Uniting Hendrix, Rimbaud and the sari; David Davidar's new novel charts a course from India to Canada
by Robert Fulford

(The National Post, 11 September 2007)

The knowledge that religion can drive otherwise intelligent people to murder has been lodged at the centre of the world's consciousness ever since that terrible moment six years ago this morning. David Davidar, an Indian writer and publisher who runs Penguin Canada, doesn't mention 9/11 in his novel The Solitude of Emperors ( McClelland & Stewart), but it would be impossible not to think of it while reading his story about a homicidal struggle between Hindus and Muslims.

On Dec. 6, 1992, Hindu fundamentalists destroyed a 16th-century mosque at the Uttar Pradesh temple city of Ayodhya. They claimed the site was the sacred birthplace of Lord Rama. The government made no great effort to save the mosque, perhaps because the violent passion of the Hindus intimidated the police or perhaps because certain politicians were sympathetic to fanatical Hindu nationalism. Muslims responded with violence, and Hindus replied with more violence. About 2,000 people were killed, many of them beaten to death in the street by gangs of young men who were suddenly persuaded that it was virtuous to kill Hindus because they were Hindus or Muslims because they were Muslims.

"It felt inevitable," Davidar said when I talked to him last week. "It was like a plane crash you knew was happening and nothing could stop." But the killing was not a total surprise to Indians. "India is a tinderbox," Davidar said. "There's something like this always just under the surface."

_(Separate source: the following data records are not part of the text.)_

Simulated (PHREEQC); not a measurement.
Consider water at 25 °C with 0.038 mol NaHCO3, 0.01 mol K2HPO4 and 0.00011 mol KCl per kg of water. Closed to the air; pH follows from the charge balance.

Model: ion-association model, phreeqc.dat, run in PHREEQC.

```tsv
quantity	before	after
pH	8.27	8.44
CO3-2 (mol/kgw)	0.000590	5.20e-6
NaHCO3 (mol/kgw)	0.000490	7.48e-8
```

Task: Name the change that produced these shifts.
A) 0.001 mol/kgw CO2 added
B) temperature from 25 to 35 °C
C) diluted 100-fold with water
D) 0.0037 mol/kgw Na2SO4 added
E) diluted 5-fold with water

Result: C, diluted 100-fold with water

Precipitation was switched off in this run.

As he sees it, extremists promoting these passions are not motivated by religious feeling. "For them it is a means to an end," a way of enhancing their stature and pushing their political agenda. They appeal especially to the hopeless, who are grateful for something that gives purpose to their impoverished and in many ways empty lives.

The Solitude of Emperors, which Davidar describes as a frankly political book, mixes unexpected characters with historical events. At one point, for instance, we meet Noah, a cynic who loves India but hates its unruly, hypocritical passions. He also adores Jimi Hendrix -- in his view the greatest of all guitar players --and quotes his own poetry alongside Rimbaud's and Cavafy's.

He says his extensive romantic life is enriched by the ubiquitous saris: "Nowhere in the world will you find a garment that better celebrates the beauty of a woman than the sari. Flowing like water, settling like rain, tantalizing and bold as it switches and slides off breast and buttock, it's a garment that's untailored and pure, unsullied by the slicing of scissors and the piercing of needles, a garment of the Gods that's lasted, virtually unchanged, for 3,000 years." That speech reminded me that India long ago produced the world's most imaginative erotic sculpture.

But Davidar's central figure, Vijay, comes across as a familiar character from the fiction writer's bag of tricks, a wan and passive fellow, the sort who shows up in Chekhov, waiting nervously for his life to begin. Vijay yearns to escape his boring hometown.

In an uncharacteristically bold move, he gets a job on a Bombay weekly paper, The Indian Secularist, working for a famous editor, Rustom Sorabjee. For Davidar, Vijay exemplifies the more or less helpless people on whom history acts. He nearly dies at the hands of a Hindu gang that believes he's a Muslim. Sorabjee explains, to Vijay and the reader, that Indian secularism includes respect for all religions. "We don't believe in throwing religion overboard," he says. He thinks it has its place and turns malign only when exceeding its boundaries.

He argues that simple-minded fundamentalists pare people down to a single characteristic, their religious identity, excluding whatever makes them unique. A sensible religion would call that heresy, since it implies that God created extremely limited creatures.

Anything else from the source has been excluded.